# What is the meaning of non-coordinate basis?

Integral curves of non-coordinate (anholonomic) basis vectors also exist, they just don't form a coordinate system.

This might be a bit difficult to swallow, but the heart of the issue in a coordinate system, the coordinates are *independent*.

Here's a direct example:

Consider polar coordinates in $\mathbb{R}^2$. These are given by $$ x=r\cos\varphi \\ y=r\sin\varphi. $$ The coordinate basis vectors are $$ \partial_r=\cos\varphi\partial_x+\sin\varphi\partial_y \\ \partial_\varphi=-r\sin\varphi\partial_x+r\cos\varphi\partial_y. $$

These are orthogonal, but not ortho*normal*. We can also norm these vectors and get $$ \hat{e}_r=\partial_r=\cos\varphi\partial_x+\sin\varphi\partial_y \\ \hat{e}_\varphi=\frac{1}{r}\partial_\varphi=-\sin\varphi\partial_x+\cos\varphi\partial_y. $$
The first set is holonomic, the second isn't, you can calculate $ [\hat{e}_r,\hat{e}_\varphi]$ to ascertain this.

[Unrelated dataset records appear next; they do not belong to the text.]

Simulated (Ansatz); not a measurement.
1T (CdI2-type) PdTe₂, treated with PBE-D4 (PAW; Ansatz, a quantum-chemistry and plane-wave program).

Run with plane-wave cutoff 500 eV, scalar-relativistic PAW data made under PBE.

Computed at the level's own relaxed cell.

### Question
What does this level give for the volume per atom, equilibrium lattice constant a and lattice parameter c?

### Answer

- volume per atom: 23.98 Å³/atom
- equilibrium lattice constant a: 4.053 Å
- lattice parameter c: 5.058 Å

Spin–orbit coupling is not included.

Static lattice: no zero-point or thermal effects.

To try to interpret what it means for the integral curves of the anholonomic set not forming coordinates, consider that for the *holonomic* polar coordinate vectors, the $\partial_\varphi$ vector is longer, the further you are away from the origin. This is expected, $\varphi$ is an angular coordinate, the same angular displacement corresponds to larger and larger actual displacements the further you are away from the origin.

Consider now the integral curves of the set $\hat{e}_r,\hat{e}_\varphi$ instead. It is visually clear that the "paths" corresponding to the integral curves are the same, BUT the parametrization for the $\varphi$-curves are different. The vector field $\hat{e}_\varphi$ has the same length everywhere, so all "$\hat{\varphi}$" curves have the same velocity.

Imagine you are at the point $(r_0,\varphi_0)$. You move a parameter $\bar{\varphi}$ along the *integral curves of $\hat{e}_\varphi$*. Since the integral curves are path-length parametrized (the length of $\hat{e}_\varphi$ is 1 after all), you move a distance of $\bar{\varphi}$, and now you are at $(r_0,\varphi_0+\frac{1}{r_0}\bar{\varphi})$ (remember that I am measuring points in the *original* "holonomic" coordinates and that the real displacement corresponding to a coordinate displacement $\varphi$ is $\bar{\varphi}=r_0\varphi$, since we are at radius $r_0$).

Now we move radially to $2r_0$, so our coordinates are $(2r_0,\varphi_0+\frac{1}{r_0}\bar{\varphi})$. After this, we move along the integral curves of $\hat{e}_\varphi$ a parameter value of $-\bar{\varphi}$. This is once again, "actual displacement", and its value in $\varphi$-coordinates is $-\frac{1}{2r_0}\bar{\varphi}$, since we are now at radius $2r_0$.

Our new position is $(2r_0,\varphi_0+\frac{1}{r_0}\bar{\varphi}-\frac{1}{2r_0}\bar{\varphi})=(2r_0,\varphi_0+\frac{1}{2r_0}\bar{\varphi})$. Now we move back radially from $2r_0$ to $r_0$, and end up at $(r_0,\varphi_0+\frac{1}{2r_0}\bar{\varphi})$.

What we notice is that we did not do a loop at all, we had a net displacement of $\frac{1}{2r_0}\bar{\varphi}$ in the angular direction.

Now, if there actually *did* exist an $(r,\hat{\varphi})$ coordinate system attached to the basis $(\hat{e}_r,\hat{e}_\varphi)$, then in this coordinate system our path would have been $$ (r_0,\hat{\varphi}_0)\mapsto (r_0,\hat{\varphi}_0+\bar{\varphi})\mapsto (2r_0,\hat{\varphi}_0+\bar{\varphi}) \mapsto (2r_0,\hat{\varphi}_0+\bar{\varphi}-\bar{\varphi})=(2r_0,\hat{\varphi}_0)\mapsto (r_0,\hat{\varphi}_0), $$
so we would have made a "coordinate loop", yet we would have had a net displacement. The "anholonomic coordinates" are not unambigous, because doing a finite loop, we ended up in a different point, yet both points have the same coordinates.

Clearly a coordinate system could never work this way.

I am not sure what your indices mean, but usually a non coordinate basis will be written as, $e^\mu_a(x^\nu)$ such that $g_{\mu\nu}e^\mu_ae^\nu_b = \eta_{ab}$. The thing that classifies a basis as a coordinate basis is a vanishing Lie bracket (see here for a similar question).